At the same time, much remains to be done. Economic and
social progress has been uneven both within and among
countries, and Latin America's record in translating economic
growth into poverty reduction has been very disappointing.
Latin American countries have the greatest income
disparities of any region in the world. The poorest 20 percent
of the population receive less than five percent of total
income while the richest 20 percent receive 53 percent.
More than 15 percent of the population are living on less
than $1 per day; more than 36 percent are living on less than
$2 per day. These shares have roughly remained constant, and
perhaps have had only a slight decline over the past 10 years
or so.
One of Latin America's most crucial development challenges
is to do a better job in ensuring that efforts to promote
economic growth, poverty reduction, and economic inclusion are
mutually reinforcing.
In addressing this challenge, we know some things about the
factors that contribute to equitable growth. For example, there
is now a broad consensus on the need to focus explicitly on
attacking poverty and by concentrating resources more
effectively on interventions that most directly affect poverty.
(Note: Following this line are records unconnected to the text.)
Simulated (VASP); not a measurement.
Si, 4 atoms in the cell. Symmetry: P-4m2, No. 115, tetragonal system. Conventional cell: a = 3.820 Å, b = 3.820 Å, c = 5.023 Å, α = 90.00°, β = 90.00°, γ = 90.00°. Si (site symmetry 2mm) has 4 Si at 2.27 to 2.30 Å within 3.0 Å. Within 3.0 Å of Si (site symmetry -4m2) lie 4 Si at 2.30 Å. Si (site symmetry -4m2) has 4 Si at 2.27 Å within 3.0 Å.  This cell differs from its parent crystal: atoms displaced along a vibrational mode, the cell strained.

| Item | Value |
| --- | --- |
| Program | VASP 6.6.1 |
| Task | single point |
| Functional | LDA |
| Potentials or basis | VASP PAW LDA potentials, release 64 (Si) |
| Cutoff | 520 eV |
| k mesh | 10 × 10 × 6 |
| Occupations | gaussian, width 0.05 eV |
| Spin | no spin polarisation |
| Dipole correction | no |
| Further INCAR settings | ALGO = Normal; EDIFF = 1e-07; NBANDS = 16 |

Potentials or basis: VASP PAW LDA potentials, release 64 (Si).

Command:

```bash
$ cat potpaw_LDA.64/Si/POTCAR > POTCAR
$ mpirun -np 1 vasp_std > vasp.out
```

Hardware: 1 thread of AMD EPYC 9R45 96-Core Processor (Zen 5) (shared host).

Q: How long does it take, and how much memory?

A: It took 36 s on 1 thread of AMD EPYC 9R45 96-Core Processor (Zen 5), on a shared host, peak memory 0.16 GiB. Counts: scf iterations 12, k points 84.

While it is crucial for the countries of the region to maintain
sound economic management, they also need to give priority to
investments in human development, particularly the provision of
stronger and more efficient basic education and health services
and rural development that expand opportunities for the poor.
I would like to turn to the roles of the two banks
specifically. Because Latin America's per capita income is
relatively high compared to other developing regions, only a
small portion of World Bank and Inter-American Development Bank
assistance--concessional assistance, that is--is provided to
the region, roughly about $875 million annually over the past
five years. This assistance is restricted to the region's
poorest countries: Bolivia, Guyana, Haiti, Honduras, and
Nicaragua.
The level of hard loan lending to Latin America normally
averages about $10 billion annually. There was a substantial
increase in assistance during 1998 and 1999 to a peak of about
$16 billion in 1999 to cushion the financial and development
impacts of the crises in particularly Argentina and Brazil.
Lending has now returned to more normal levels.
Throughout the 1990's, in terms of net transfers instead of
new lending, it is not unusual in some years for the Latin
American region as a whole to have a negative flow, an outflow
in repayments and charges vis-a-vis new lending, or in other
years to see net flows roughly in balance.
The effectiveness of MDB lending to Latin America varies by
country. Overall, we believe the World Bank and the IDB have
played a highly positive role in encouraging and supporting
countries of the region to build economic frameworks necessary
to make markets work more effectively and allow private
enterprise to grow.
I would like to use two examples of success stories in the
region: Argentina and Bolivia.
Since 1991, when Argentina began a dramatic turn-around,
Argentina has been the second largest Latin American borrower
from both the World Bank and the Inter-American Bank. Over this
period, in sharp contrast to its past stagnation, economic
growth averaged five percent per year. Total GNP doubled in
real terms, and the economy was put on a sounder footing to
address outstanding problems, particularly a stubbornly high
level of unemployment and the need to improve certain social
indicators that have been deteriorating, such as income equity
and poverty. The World Bank committed a total of $12.6 billion
since 1991 in a program that evolved from support of public
sector reform and privatization to support of financial sector
reform, and then provincial reform, focused first on provincial
finances and increasingly on provincial social sector issues.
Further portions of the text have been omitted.